How to write descriptively – Nalo Hopkinson


We read fiction for many reasons.
To be entertained,
to find out who done it,
to travel to strange, new planets,
to be scared,
to laugh,
to cry,
to think,
to feel,
to be so absorbed that for a while we forget where we are.
So, how about writing fiction?
How do you suck your readers into your stories?
With an exciting plot? Maybe.
Fascinating characters? Probably.
Beautiful language? Perhaps.
“Billie’s legs are noodles. The ends of her hair are poison needles.
Her tongue is a bristly sponge, and her eyes are bags of bleach.”
Did that description almost make you feel as queasy as Billie?
We grasp that Billie’s legs aren’t actually noodles.
To Billie, they feel as limp as cooked noodles.

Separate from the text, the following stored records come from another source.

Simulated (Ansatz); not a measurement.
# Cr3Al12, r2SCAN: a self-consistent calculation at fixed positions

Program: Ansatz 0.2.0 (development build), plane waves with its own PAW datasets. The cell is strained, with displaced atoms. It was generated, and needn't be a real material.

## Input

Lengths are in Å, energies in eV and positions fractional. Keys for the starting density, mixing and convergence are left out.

It’s an implied comparison, a metaphor.
So, why not simply write it like this?
“Billie feels nauseated and weak.”
Chances are the second description wasn’t as vivid to you as the first.
The point of fiction is to cast a spell,
a momentary illusion that you are living in the world of the story.
Fiction engages the senses,
helps us create vivid mental simulacra
of the experiences the characters are having.
Stage and screen engage some of our senses directly.
We see and hear the interactions of the characters and the setting.
But with prose fiction,
all you have is static symbols on a contrasting background.
If you describe the story in matter of fact, non-tactile language,
the spell risks being a weak one.
Your reader may not get much beyond interpreting the squiggles.
She will understand what Billie feels like,
but she won’t feel what Billie feels.
She’ll be reading, not immersed in the world of the story,
discovering the truths of Billie’s life at the same time that Billie herself does.
Fiction plays with our senses:
taste,
smell,
touch,
hearing,
sight,
and the sense of motion.
It also plays with our ability to abstract and make complex associations.
Look at the following sentence.
“The world was ghost-quiet,
except for the crack of sails and the burbling of water against hull.”
The words, “quiet,” “crack,” and “burbling,”
engage the sense of hearing.
Notice that Buckell doesn’t use the generic word sound.
Each word he chooses evokes a particular quality of sound.
Then, like an artist laying on washes of color
to give the sense of texture to a painting,
he adds anoter layer, motion, “the crack of sails,”
and touch, “the burbling of water against hull.”
Finally, he gives us an abstract connection
by linking the word quiet with the word ghost.
Not “quiet as a ghost,”
which would put a distancing layer of simile
between the reader and the experience.
Instead, Buckell creates the metaphor “ghost-quiet”
for an implied, rather than overt, comparison.
Writers are always told to avoid cliches
because there’s very little engagement for the reader in an overused image,
such as “red as a rose.”
But give them,
“Love…began on a beach.
It began that day when Jacob saw Anette in her stewed-cherry dress,”
and their brains engage in the absorbing task
of figuring out what a stewed-cherry dress is like.
Suddenly, they’re on a beach about to fall in love.
They’re experiencing the story at both a visceral and a conceptual level,
meeting the writer halfway in the imaginative play
of creating a dynamic world of the senses.
So when you write, use well-chosen words
to engage sound, sight, taste, touch, smell, and movement.
Then create unexpected connotations among your story elements,
and set your readers’ brushfire imaginations alight.